In Alabama Case, U.S. Supreme Court Invalidates Key Provision of the Voting Rights Act

06.25.13

Today, the United States Supreme Court in Shelby County v. Holder, No. 12-96, struck down Section 4 of the Voting Rights Act and effectively gutted one of the nation’s most important and successful civil rights laws.

The Voting Rights Act of 1965 (VRA) “is no ordinary legislation,” Justice Ruth Bader Ginsburg wrote in her dissent, joined by Justices Stephen G. Breyer, Sonia Sotomayor, and Elena Kagan. She summarized her opinion from the bench today in an unusual expression of deep disagreement. “It is extraordinary because Congress embarked on a mission long delayed and of extraordinary importance: to realize the purpose and promise of the Fifteenth Amendment,” which barred racial discrimination in voting and authorized Congress to enforce it.
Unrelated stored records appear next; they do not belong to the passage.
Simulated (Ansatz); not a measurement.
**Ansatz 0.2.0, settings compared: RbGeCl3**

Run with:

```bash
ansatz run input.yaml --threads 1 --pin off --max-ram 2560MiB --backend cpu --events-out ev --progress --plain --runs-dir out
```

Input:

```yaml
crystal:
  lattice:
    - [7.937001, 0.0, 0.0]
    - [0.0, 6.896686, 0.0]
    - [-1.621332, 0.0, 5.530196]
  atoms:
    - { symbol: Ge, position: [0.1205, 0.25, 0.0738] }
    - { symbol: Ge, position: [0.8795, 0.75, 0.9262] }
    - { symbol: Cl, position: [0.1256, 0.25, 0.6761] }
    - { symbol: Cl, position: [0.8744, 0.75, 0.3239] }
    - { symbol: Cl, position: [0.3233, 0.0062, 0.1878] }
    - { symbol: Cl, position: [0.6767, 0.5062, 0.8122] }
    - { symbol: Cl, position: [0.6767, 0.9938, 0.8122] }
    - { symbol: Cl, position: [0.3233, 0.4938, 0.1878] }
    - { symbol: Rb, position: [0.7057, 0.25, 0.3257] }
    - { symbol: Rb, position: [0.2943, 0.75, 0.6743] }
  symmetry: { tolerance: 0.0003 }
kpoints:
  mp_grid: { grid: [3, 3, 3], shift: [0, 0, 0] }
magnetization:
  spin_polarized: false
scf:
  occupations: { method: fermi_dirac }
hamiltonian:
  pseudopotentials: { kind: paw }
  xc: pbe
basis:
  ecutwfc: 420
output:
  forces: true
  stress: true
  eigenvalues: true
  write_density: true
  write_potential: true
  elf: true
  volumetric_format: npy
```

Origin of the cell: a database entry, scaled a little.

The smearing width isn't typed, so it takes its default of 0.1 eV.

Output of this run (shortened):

The VRA has successfully blocked voting discrimination by requiring approval from the Justice Department or a federal court for all changes to voting laws in the regions of the country with the most aggravated records of rank discrimination against minority voting rights. Section 5 contains the “preclearance” requirement; Section 4 is the “coverage formula” that determines which jurisdictions must obtain preclearance. Today’s decision struck down only Section 4 but without it, Section 5 is meaningless — unless Congress passes new legislation for determining which states would be covered.

Chief Justice John G. Roberts delivered the majority opinion, joined by Justices Antonin Scalia, Anthony M. Kennedy, Clarence Thomas and Samuel A. Alito. The majority ruled that Section 4 is unconstitutional, reasoning that the formula devised in 1965 and since revised and extended several times by Congress is invalid because “[t]he conditions that originally justified these measures no longer characterize voting in the covered jurisdictions.”

Chief Justice Roberts wrote that, since 1965, “largely because of the Voting Rights Act, voting tests were abolished, disparities in voter registration and turnout due to race were erased, and African-Americans attained political office in record numbers.” Although the Court usually defers to Congress in these matters, the majority concluded that when Congress reauthorized the law in 2006, it ignored these developments and left in place a formula “based on 40-year-old facts having no relationship to the present day.”

Yet voting discrimination – and the need for the VRA – continues in the present day, the dissenters pointed out. Indeed, “jurisdictions covered by the preclearance requirement continued to submit, in large numbers, proposed changes to voting laws that the Attorney General declined to approve, auguring that barriers to minority voting would quickly resurface were the preclearance remedy eliminated.”

And first-generation forms of discrimination like voting tests and poll taxes have receded only to be supplanted by second-generation barriers, such as racial gerrymandering (redrawing legislative districts in an “effort to segregate the races for purposes of voting”) and at-large voting in cities with a sizable Black minority (which effectively eliminates the potency of the minority’s votes by permitting the overall majority to control the election of each city council member).

“The sad irony of today’s decision lies in its utter failure to grasp why the VRA has proven effective,” wrote Justice Ginsburg. “The Court appears to believe that the VRA’s success in eliminating the specific devices extant in 1965 means that preclear­ance is no longer needed. With that belief, and the argument derived from it, history repeats itself.”